This post is part of a series on branding and marketing in the run up to my teaching on the RPS ‘Introduction to Business for Photographers’ course in April.
It is preceded by Developing your brand – Part 1: your values and messages; Part 2: your brand’s identity and strategy and Developing your marketing strategy – Part 1: Your website
An effective way of getting people to hear about your business and see your work is through sharing your images, and creating opportunities for others to share them via blogging and social media (Facebook, Google+, Twitter, Instagram etc).
A blog allows you to publish individual pieces (‘posts’) on events or projects regularly, and to showcase your most recent work. This gives you the opportunity to connect with your potential ideal clients through the story you tell, and allows your current clients to share your work. If you emphasise your brand messages clearly in your posts, it can be a powerful way of connecting with the people you want to work with. Remember, while blogs give you the opportunity to share more of your work than you might present in your website portfolio, it’s best to show only your best work and the work you would want to shoot again.
To attract and keep regular readers, you’ll need useful and interesting content. Decide on a clear focus for your blog, whether is it sharing the work you produce, sharing stories to connect with your ideal clients, or sharing insight into your industry. Remember, simplicity and clarity in association with your brand messages will put you in the best position.
Creating outward links to venues, locations and collaborators within a post will encourage others to link back to your blog, and this network of outgoing and incoming links will help you rise higher in search results.
A successful blog requires regular, consistent posting so it’s best to have a clear strategy: plan for how often you will post and the content you will share. You can create posts in advance and schedule them to go up on a particular day of the week at a specified time.
b) Social Media
Word of mouth is one of the best forms of marketing, and social media is a free way of getting your brand message out in to the global marketplace. Key social media platforms are Facebook, Twitter, Google+, with Instagram and Pinterest becoming increasingly important for photographers. Create accounts and business pages on these key platforms, and enable share buttons for these platforms on your website and blog. The aim is to get the conversation going with your ideal clients and industry peers on many different platforms. This will ensure you reach as wide an audience as possible.
Do simplify your approach to social media. Be clear on who you want to talk to and the best way to reach your ideal clients. Who you are and what your brand is will inform what type of images you share and how you interact on social media. This extends from to the captions you give your images and the tone of what you say.

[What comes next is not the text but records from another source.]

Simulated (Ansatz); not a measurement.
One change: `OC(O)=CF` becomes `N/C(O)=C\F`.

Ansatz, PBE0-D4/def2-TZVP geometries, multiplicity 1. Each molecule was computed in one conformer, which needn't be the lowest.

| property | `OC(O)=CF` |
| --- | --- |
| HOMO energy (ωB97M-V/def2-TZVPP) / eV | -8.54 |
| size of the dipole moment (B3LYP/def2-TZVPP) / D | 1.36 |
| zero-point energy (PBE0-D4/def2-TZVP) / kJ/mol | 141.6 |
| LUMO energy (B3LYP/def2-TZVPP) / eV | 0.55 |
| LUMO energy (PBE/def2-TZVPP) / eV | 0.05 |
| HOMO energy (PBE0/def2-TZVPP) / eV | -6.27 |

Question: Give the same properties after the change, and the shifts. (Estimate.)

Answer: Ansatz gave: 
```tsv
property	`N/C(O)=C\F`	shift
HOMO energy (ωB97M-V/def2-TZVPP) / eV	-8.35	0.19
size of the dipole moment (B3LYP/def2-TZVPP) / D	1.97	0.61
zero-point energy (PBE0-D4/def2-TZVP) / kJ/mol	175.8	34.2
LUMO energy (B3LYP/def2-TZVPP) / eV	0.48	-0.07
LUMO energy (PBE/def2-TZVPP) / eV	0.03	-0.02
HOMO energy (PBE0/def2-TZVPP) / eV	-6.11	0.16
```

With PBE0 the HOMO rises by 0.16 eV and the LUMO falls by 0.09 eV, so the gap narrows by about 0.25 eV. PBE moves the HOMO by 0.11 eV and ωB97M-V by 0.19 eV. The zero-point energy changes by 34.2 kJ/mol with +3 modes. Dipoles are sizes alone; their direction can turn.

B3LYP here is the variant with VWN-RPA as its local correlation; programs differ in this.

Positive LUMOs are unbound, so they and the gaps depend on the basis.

How you interact and what you share on social media will reflect directly on your business. While it can be good to share some personal images and stories on social media to allow your ideal clients to connect with you, make sure that the quality and message of your images align with your brand identity, and always step away when you are feeling negative.
Do think about using different platforms for connecting with different groups: Facebook is a good way of connecting with your existing clients and creating word of mouth referrals through tagging your clients in your images; Twitter is useful for connecting with others in your industry.
Remember there are lots of timesaving applications to help you pre-schedule social media sharing on multiple platforms or post from one social media platform to another, but do tailor what you post where to the audience you are trying to engage with on each platform.